There’s a documentary you should watch, if you have the bandwidth. It’s titled, The Revolution Will Not Be Televised. It’s about an attempt to overthrow Venezuelan president Hugo Chavez. The parallels to Edsa Dos and Edsa Tres are striking -and the differences, even more so.
Chavez, a former army officer, wins the presidency in an election as a populist. He announces that the state-owned oil company, dominated by the wealthy mestizos, will be under new management. The head of the confederation of business owners and a leader of a labor union associated with the wealthy go to Washington to complain; the Bush administration views Chavez as a dangerous pro-Castro radical. Chavez can rely only on the state-owned TV station while the rest of the TV media is in private hands.

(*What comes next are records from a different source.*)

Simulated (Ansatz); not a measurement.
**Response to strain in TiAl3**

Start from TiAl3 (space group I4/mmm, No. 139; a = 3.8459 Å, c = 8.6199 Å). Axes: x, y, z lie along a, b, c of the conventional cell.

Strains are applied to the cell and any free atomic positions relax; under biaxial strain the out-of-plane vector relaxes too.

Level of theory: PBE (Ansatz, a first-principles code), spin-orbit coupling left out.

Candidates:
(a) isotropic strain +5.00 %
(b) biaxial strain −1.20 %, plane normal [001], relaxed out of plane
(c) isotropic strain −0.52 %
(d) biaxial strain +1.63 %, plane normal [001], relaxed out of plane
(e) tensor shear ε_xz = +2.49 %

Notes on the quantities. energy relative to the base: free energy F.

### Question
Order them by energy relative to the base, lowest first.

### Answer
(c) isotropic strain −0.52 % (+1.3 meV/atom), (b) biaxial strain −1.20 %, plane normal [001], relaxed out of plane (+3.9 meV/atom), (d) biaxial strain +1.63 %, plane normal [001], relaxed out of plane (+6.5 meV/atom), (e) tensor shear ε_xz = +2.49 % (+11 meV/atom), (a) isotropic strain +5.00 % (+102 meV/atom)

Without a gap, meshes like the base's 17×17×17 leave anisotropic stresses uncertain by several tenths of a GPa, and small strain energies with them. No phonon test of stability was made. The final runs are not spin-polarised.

The opposition calls for people power; media rallies to the call; senior military officers ask Chavez to step down. Rallies against the government and counter-rallies take place. Both sides confront each other at the gates of the presidential palace. Shots are fired -not by the army, vainly trying to serve as a buffer between the two sides- and people die. There are snipers. But from which camp? The private media deliberately distorts reality and says the firing was done by Chavez supporters. Things escalate.
Tanks surround the palace. Military officers arrive to demand Chavez’s resignation. He refuses. They threaten to bomb the palace. He decides to place himself under the custody of the rebels -but refuses to resign. He is taken away. The rest of the documentary details the startling return to power of Chavez 48 hours later.